The Daily Globe - Serving Gogebic, Iron and Ontonagon Counties

Ironwood quiz bowl competes in national tournament

 


IRONWOOD TOWNSHIP — For a second year in a row; the Ironwood Area Schools quiz bowl team competed in a national tournament, taking 12th place in a tournament in Chicago Monday.

Ironwood was among the over 200 teams from around the country that competed in the three-day event, coach Steve Boyd said — with all the teams having won local tournaments to earn their place.

“The requirements to get into (the tournament) is, you have to finish first in a state or regional tournament,” Boyd said.

Each team competed in at least six matches, with a 4-2 record needed to advance to the finals.

“And that's what we went, 4 and 2,” Boyd said.

The teams then competed in a single-eliminations final round, where Ironwood finished 12 overall.

Ironwood's wins at both of Gogebic Community College's tournaments — along with a second place finish in the Upper Peninsula-wide tournament in Marquette — secured Ironwood's spot, according to Boyd.

Boyd said the Chicago tournament had slightly different rules from the tournaments Ironwood normally competes in, which resulted in faster matches covering more material.

“Each match had four quarters, but all together they finish it in less than half an hour. So it flies pretty quick,” Boyd said. “When we do the ones at GCC, they're usually 45 minutes to one hour.”

Teams were also only allowed one guess per question, rather than multiple attempts like Ironwood is used to.
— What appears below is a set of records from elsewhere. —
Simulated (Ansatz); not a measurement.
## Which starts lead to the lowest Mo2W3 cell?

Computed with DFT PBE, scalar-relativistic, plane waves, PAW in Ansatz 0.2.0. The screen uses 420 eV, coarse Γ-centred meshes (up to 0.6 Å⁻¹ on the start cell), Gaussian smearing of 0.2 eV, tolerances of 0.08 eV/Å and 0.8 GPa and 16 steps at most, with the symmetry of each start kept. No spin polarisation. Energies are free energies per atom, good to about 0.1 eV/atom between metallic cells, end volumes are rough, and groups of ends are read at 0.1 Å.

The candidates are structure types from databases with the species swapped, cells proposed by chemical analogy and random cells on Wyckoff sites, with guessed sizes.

The first quarter of each match featured toss-up questions either team could answer, the second quarter featured toss-up questions with bonus questions for the team that answers the original question correctly, the third quarter was a lighting round with 10 questions in 60 seconds and the fourth round was a toss-up round with harder questions.

Boyd was proud of his team — which was comprised of Zane Ozzello, Ian Bentley, Rico Braucher and Corissa Mattson and Emily Carey — for competing against much bigger schools; which were from as far away as Illinois, Nebraska, Texas, Virginia and Ohio.

“We lost to a school that had 6,000 (students) in their high school,” Boyd said. “There were some schools there where quiz bowl was a class. There were a couple schools where the quiz bowl kids are actually in a separate academic (track); where they have their English, math, social studies and science in a block — just the quiz bowl kids.”

Even though Ironwood may not have had some of these advantages, Boyd said his team handled the pressure of the competition — earning several victories on the last question of the match.

“Our kids really did well and the community should be proud of them,” Boyd said. “We beat much larger schools and they really stood toe-to-toe with much larger schools and didn't blink.”

While in Chicago; the team also took in a show at Second City, explored the Midwest's largest book fair, attended the Chicago Blues Fest and “ate well,” according to Boyd.

He thanked the district for its support of the team, and teacher Ted Sim for the use of his room for team practices.

The good showing at the national competition has Boyd excited for next year's quiz bowl season.

“I can't wait, I only graduated one,” Boyd said laughing. “It's going to be a great team.”